Donizetti Francesca di Foix

Two Donizetti delights restored

Record and Artist Details

Composer or Director: Gaetano Donizetti

Genre:

Opera

Label: Opera Rara

Media Format: CD or Download

Media Runtime: 76

Mastering:

Stereo
DDD

Catalogue Number: ORC28

Tracks:

Composition Artist Credit
Francesca di Foix Gaetano Donizetti, Composer
Alfonso Antoniozzi, The Count, Bass-baritone
Annick Massis, The Countess, Francesca di Foix, Soprano
Antonello Allemandi, Conductor
Bruce Ford, The Duke, Tenor
Gaetano Donizetti, Composer
Geoffrey Mitchell Choir
Jennifer Larmore, The Page, Edmondo, Mezzo soprano
London Philharmonic Orchestra
Pietro Spagnoli, The King, Baritone

Composer or Director: Gaetano Donizetti

Genre:

Opera

Label: Opera Rara

Media Format: CD or Download

Media Runtime: 66

Mastering:

Stereo
DDD

Catalogue Number: ORCD29

Tracks:

Composition Artist Credit
Elvida Gaetano Donizetti, Composer
Anne-Marie Gibbons, Zulma, Mezzo soprano
Annick Massis, Elvida, Soprano
Antonello Allemandi, Conductor
Ashley Catling, Ramiro, Tenor
Bruce Ford, Alfonso, Tenor
Gaetano Donizetti, Composer
Geoffrey Mitchell Choir
Jennifer Larmore, Zeidar, Mezzo soprano
London Philharmonic Orchestra
Pietro Spagnoli, Amur, Baritone
Towards the bottom of a capacious barrel, these two one-act operas with titles to which (is it safe to say?) none of our readers will be able to put a single tune, have lain in darkness and silence for more than 150 years. They now come forth in some- thing like glory, confounding the prophets who assuredly must have cried ‘Disturb them not! Let them lie! They’re better where they are!’

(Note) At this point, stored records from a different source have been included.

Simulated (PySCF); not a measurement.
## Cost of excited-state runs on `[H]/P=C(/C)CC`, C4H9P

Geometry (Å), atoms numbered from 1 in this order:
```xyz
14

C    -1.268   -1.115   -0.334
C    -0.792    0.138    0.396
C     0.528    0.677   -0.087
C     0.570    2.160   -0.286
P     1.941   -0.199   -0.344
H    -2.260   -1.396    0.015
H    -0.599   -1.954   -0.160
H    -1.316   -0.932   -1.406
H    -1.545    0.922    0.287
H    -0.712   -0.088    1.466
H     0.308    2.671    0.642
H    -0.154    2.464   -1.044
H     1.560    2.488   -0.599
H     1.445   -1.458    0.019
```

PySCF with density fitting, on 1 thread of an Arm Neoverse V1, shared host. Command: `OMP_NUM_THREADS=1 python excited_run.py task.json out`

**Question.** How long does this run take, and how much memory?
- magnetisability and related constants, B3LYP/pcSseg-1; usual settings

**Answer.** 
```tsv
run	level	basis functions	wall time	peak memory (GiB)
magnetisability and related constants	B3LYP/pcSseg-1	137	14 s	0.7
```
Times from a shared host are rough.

Francesca di Foix dates from 1831, shortly after Donizetti’s great success with Anna Bolena. Designated ‘melodramma giocoso’, it tells of an amusing episode at Court, where arrangements are made to welcome a lovely young Countess whom her mean old husband normally keeps at home more or less under lock and key. The libretto is deftly woven and the music is fresh and high-spirited. As Jeremy Commons says in his introductory essay, it is ‘a witty and often wry little satirical comedy… a quirky odd-man-out in Donizetti’s output’.

Elvida is earlier (1826), more serious and less worth taking seriously. Its story crams the action of a full-length opera into three short scenes. A more mature composer might have identified his characters with music that was uniquely theirs rather than merely fitting them up as character-types. And yet there is much to enjoy. Again, Dr Commons points helpfully, in this case, to a trio near the end of the opera as ‘the jewel in the crown’. Personally, my feelings turn towards admiration even at moments when Donizetti makes us smile and tap our feet while the librettist is urging us to cower in horror at the likely fate of the noble heroine and her manly lover. It was once considered facile (in a pejorative sense) to have such a ready supply of melodies at hand; today, when the supply seems to have dried up completely, this is a complaint we are perhaps less likely to make.

The operas, though boxed separately, are well-paired. Each was written for a royal occasion, which meant that nobody paid them much attention. As little one-acters they got lost after four performances (Elvida) or seven (Francesca). They were also written for star singers (Lablache and Rubini in 1826, Tamburini in 1831) whose special needs had to be high among the composer’s priorities, and that meant plenty of florid writing and ornamentation. It says much for the present singers that they can take on, and deal so successfully with, the vocal challenges of both operas.

The limpid purity of Annick Massis’s voice, it’s true, is better suited to the lighter manner of Francesca than to the heroic, death-defying Elvida, but she deals remarkably well with the technical difficulties of both. Bruce Ford does more than merely cope with the fearsome tessitura of the tenor roles, singing with elegance as the Duke in Francesca and adding robustness of tone and declamation for the Castilian warrior of Elvida. Pietro Spagnoli is the interesting baritone, probably a bit high for the King and not quite sonorous enough for the Moor, but well-defined and skillful in his fioritura. And the fourth in the quartet is Jennifer Larmore, a distinguished member of the casts who has also the distinction of playing the one ‘real’ character in Elvida, the dutiful son who opposes his father, and the sincere lover who renounces his beloved. Antonello Allemandi conducts effectively, the LPO play splendidly, and all the elements are well balanced by producer and engineers.